Comments (4)
Hi @Beliefuture !
Thanks for your interest in Grammarinator!
Empty output are generated by HTMLGenerator if all the quantified components of the starting htmlDocument rule decides to stop generation at the first iteration. Since there is 0.5 chance for stopping and continuing the loop at every iteration and since there is 6 quantified components in htmlDocument
, empty output happen with 0.5^6 chance.
As per the invalid output... these output might look as invalid HTMLs (and some of them are indeed), however they fulfill all the requirements defined by the grammar. The grammar doesn't have any information about tag or attribute names or attribute values. It doesn't know anything about spaces between the tokens. It doesn't know the semantics of style, script or xml tags. Etc. This is simply because these grammars are parser grammars. They are responsible to check only the syntax of an input and all the further checks are usually implemented manually. Similarly, if these grammars are used to generate output, then the additional information needed to be defined manually. Either by editing the grammar itself with rule rewrites, custom predicates or actions (probably with loosing the possibility of using the grammar for parsing) or by implementing custom generator subclasses and/or models/listeners/serializers etc. HTMLCustomGenerator is a basic example for such a custom generator.
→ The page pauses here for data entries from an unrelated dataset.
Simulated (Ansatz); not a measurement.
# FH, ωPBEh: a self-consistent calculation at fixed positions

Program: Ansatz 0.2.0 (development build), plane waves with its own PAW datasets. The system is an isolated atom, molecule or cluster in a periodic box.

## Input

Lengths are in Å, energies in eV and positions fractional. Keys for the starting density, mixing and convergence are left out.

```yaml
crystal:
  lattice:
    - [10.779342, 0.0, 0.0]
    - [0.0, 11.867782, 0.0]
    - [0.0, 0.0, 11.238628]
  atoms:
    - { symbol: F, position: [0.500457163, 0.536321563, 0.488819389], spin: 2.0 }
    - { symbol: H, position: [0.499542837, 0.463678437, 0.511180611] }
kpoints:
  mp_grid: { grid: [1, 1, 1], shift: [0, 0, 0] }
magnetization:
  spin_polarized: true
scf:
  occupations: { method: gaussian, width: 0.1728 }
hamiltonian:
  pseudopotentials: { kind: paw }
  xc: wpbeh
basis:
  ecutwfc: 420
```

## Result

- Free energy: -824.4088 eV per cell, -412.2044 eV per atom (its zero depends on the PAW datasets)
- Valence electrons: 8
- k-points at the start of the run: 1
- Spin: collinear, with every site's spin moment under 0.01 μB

Regarding the PostgreSQL issue, are you sure you commented out the superClass options both in the lexer and parser grammars and regenerated the generator? Another option to control the superclass of the produced generator is rewriting the superClass option from CLI like this:
grammarinator-process -DsuperClass=Generator ...
Getting only empty output from PostgreSQL is weird. Although stmtmulti is completely quantified, it should only result at most 50% empty result. Could you paste the command you used resulting in only empty output?
from grammarinator.
Hi @renatahodovan !
Thanks for your detailed explanation and sorry for the late response.
-
For the empty output by the
HTMLGenerator
, could I ask whether there exist some ways to customize the rules to enforce the quantified components not to decide to stop generation at the first or later iteration?In the meanwhile, how to control the complexity (i.e., the number of tokens) of the generated files (specify the value of the
-d
parameter?) since I have found the generated files are almost short with few tokens. -
Since there exist messy characters in the generated files (e.g.,
𧞢䯸
,왘𥍾𤏖
,𗉊𬱦
......) in the demonstrated cases above, I wonder how this tool populates these values and how to specify the set of the values to make the generated file more reasonable? -
For the class issue of PostgreSQL, I have checked the files, and I am sorry that I forget to comment the class in the
PostgreSQLLexer.g4
file.For the empty issue of PostgreSQL, I have tried to generate ten cases again for testing and only three of them are not empty (≈0.3). Based on your illustration that the default probability of the empty output is 0.5, I think it doesn't raise an issue. Does this tool adopt random strategy to generate testing cases now? Could I set my preference to make it generate specific clauses or expressions I want?
Again, I want to know how to specify the literal values of the generated SQL to make them more reasonable to be the testing cases (since they look strange?). I have listed a case below:
CREATE
OPERATOR CLASS RIGHT . U&"V" . OVERLAPS . HEADER . XMLFOREST DEFAULT FOR TYPE U&"X" % ROWTYPE USING ROWTYPE FAMILY OPEN AS STORAGE INTERVAL ( 9 ) [ 96 ] , STORAGE SETOF BIT VARYING ARRAY , OPERATOR 626 * ( COALESCE % TYPE , NONE ) FOR SEARCH , STORAGE :"" % ROWTYPE , STORAGE INTEGER ARRAY [ 7 ] , STORAGE SETOF TRANSLATE ARRAY [ 53 ]
- Another minor issue is that I encounter the following errors when I generated the
PostgreSQLGenerator
file but I think they might be attributed to theantlr
source grammar file. But I am not sure whether these errors will hinder this tool to function properly.
The farthest rule from 'root' is 'a_expr_typecast' (25 steps).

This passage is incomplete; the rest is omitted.